A community for technology geeks in Lebanon.

You are not logged in.

- Topics: Active • Unanswered

**arithma****Member**

Given a set of unique strings, all of the same size, determine the minimum number of compares needed to identify an input of the same size to one of the strings in the given set, and the string is always one of the given strings.

**Cleaner Restatement**

For a set of unique strings, all of the same size, there exists a machine that takes a string input, and only by doing single character equality comparisons will determine an index that identifies one of those strings.

Given a set of such unique strings, determine the minimum number of comparisons needed by such a machine to identify any of those strings.**Further Clarification**

Please do note that the comparison constraint applies only to the mentioned machine and not to the algorithm itself. You may compare as you please within the algorithm.

**Example 1**

Set: ["a", "b"] (two strings as the given set)

Output: 1. (Only one comparison is needed to decided which of the two strings an input is equal to)

**Example 2**

Set: ["ab", "bc"]

Output: 1.

**Example 3**

Set: ["abc", "abd", "dbc"]

Output: 2.

Note: Doing the sample exercises is fun, but I am not sure whether this problem is actually hard or not. Worth the thought though.

P.S.: I just really, reaally hope that geek won't find it pretty to solve using Mathematica.

*Last edited by arithma (February 13 2012)*

**jsaade****Member**

I am not sure i understand it? It looks to me it will always be length-1

**arithma****Member**

For 2^10 values having only bits, you would need 10 comparisons. For a subset of these 2^10 strings, I would imagine you need less comparisons.

**arithma****Member**

I think I under defined the problem.

Comparisons are only equal operations to a single character at a single location that returns either true or false.

Has anyone found this exercise interesting?

**Joe****Member**

I'm going to have to go with ZeRaW on this one. It seems that it's always going to be len(set) -1, unless I misunderstood the problem ... :-/

**jsaade****Member**

@arithma, the character by character comparison made sense now.
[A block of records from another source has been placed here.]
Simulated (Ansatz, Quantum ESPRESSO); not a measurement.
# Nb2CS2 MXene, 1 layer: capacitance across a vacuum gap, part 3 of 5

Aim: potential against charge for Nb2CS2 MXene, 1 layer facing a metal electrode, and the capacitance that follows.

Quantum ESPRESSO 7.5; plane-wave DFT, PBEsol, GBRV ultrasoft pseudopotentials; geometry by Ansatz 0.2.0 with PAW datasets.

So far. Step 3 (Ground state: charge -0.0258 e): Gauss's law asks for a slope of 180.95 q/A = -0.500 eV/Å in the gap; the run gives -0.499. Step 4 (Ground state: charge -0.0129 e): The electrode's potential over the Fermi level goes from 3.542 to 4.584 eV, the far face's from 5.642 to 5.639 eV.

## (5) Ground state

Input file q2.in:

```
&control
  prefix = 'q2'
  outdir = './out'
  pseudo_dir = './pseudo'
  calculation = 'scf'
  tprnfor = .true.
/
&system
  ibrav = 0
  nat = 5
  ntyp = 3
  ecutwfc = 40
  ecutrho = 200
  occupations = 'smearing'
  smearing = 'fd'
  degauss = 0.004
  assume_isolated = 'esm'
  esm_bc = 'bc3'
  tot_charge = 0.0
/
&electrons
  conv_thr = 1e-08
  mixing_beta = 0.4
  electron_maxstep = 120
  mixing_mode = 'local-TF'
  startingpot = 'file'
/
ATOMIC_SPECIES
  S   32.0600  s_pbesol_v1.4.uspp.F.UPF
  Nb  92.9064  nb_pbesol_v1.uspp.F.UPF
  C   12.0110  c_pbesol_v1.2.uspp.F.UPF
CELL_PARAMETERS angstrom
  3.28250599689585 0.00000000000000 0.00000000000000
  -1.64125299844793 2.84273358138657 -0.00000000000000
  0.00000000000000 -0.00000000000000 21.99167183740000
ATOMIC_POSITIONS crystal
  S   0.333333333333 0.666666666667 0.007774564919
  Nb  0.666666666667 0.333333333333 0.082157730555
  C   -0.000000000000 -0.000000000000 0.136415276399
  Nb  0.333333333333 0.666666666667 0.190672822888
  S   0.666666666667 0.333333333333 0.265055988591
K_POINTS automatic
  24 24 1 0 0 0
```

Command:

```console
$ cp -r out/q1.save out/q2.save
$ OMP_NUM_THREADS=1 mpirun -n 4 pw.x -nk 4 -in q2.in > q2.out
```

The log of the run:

I ll try to get involved in it tomorrow.

**arithma****Member**

If it still doesn't make sense, I think this will help (I will merge all of this back to the original problem statement when I know what to say):

A machine is going to make a single equality comparison at a time on the input to determine the input's index in the original set. How many comparisons does an optimized machine need to do to guarantee its ability to output the index. Note that there is for every different set of strings a different machine altogether.

**Example 4**

Set: ["aa", "ab", "ba", "bb"]

Output: 2.

If the machine sees an "a" at index 0, then the input is either "aa", or "ab".

**Example 5**

Set: ["aa", "ab", "ba"]

Output: 2.

*Last edited by arithma (February 6 2012)*

**arithma****Member**

I updated the original post to include a cleaner problem statement.

**raja****Member**

This is my solution. It runs in exponential time versus the length of the strings(though it does have some pruning, it is still exponential in the worst case).

If anyone needs explanation on how and why it works(or if you have counter examples) let me know :)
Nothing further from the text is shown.